Church of the Santa Veracruz
Church of the Santa Veracruz
The Church of the Santa Veracruz is a chapel built on December 13, 1753 at the place where the Franciscan missionaries had once built another chapel in the 16th century.
They worshiped our Señor de la Santa Veracruz or Cristo Negro de la Santa Verzcruz, a highly revered image that in principle you could see at the major altar of the parish of San Francisco de Toluca.
Currently, the Cristo Negro is at the major altar of the chapel, flanked by the the Sacred Heart of Jesus and Mary.
The front of the building, in the Baroque style, consists of two parts, a bell tower and another that contains a clock that belonged to the convent of the Carmelitas del Santo Desierto de Tenancingo.
On one side of the main gate is a plaque commemorating the first centenary in which the church was given to the Claretian Missionaries:
"On August 3, 1884, by decree of the Archbishop of Mexico Dr. Pelagius Antonio de la Bastida y Davalos, gives this church to the RR.PP Misioneros Hijos del Inmaculado Corazón de María, founded by San Antonio María Claret on July 16, 1849.

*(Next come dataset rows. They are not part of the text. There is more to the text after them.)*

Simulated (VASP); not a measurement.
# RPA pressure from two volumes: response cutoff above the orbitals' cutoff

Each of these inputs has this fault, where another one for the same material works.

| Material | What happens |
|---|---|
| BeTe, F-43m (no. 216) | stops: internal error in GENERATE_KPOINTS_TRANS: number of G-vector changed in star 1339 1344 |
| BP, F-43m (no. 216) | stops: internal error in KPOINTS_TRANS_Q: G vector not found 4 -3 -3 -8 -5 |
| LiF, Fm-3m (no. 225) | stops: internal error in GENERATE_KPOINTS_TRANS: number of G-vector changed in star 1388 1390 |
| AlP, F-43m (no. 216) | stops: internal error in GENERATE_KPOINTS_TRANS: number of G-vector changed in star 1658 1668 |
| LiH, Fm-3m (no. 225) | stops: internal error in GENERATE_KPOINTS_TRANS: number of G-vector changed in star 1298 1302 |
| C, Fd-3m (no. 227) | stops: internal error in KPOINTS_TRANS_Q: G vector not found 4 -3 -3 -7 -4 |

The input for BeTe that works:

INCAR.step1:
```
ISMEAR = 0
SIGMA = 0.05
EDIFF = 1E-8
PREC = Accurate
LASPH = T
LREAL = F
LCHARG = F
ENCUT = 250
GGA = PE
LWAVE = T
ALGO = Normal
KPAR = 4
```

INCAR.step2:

Served as parish priest of Toluca, Brother Buenaventura Merlin is remembered by many titles, and as the church Chaplain Brother Manuel Escudero who, on behalf of the Archbishop, handed the keys of the church to the M.R.P. Domingo Solá y Vives C.M.F. Within a year, on April 4, 1885, P. Domingo Solá, in the annexes of the Church of the Santa Veracruz founded the Spanish-Mexican College where he molded many generations of Toluqueños. Taught culture at this Center of Learning from 1885 to 1914."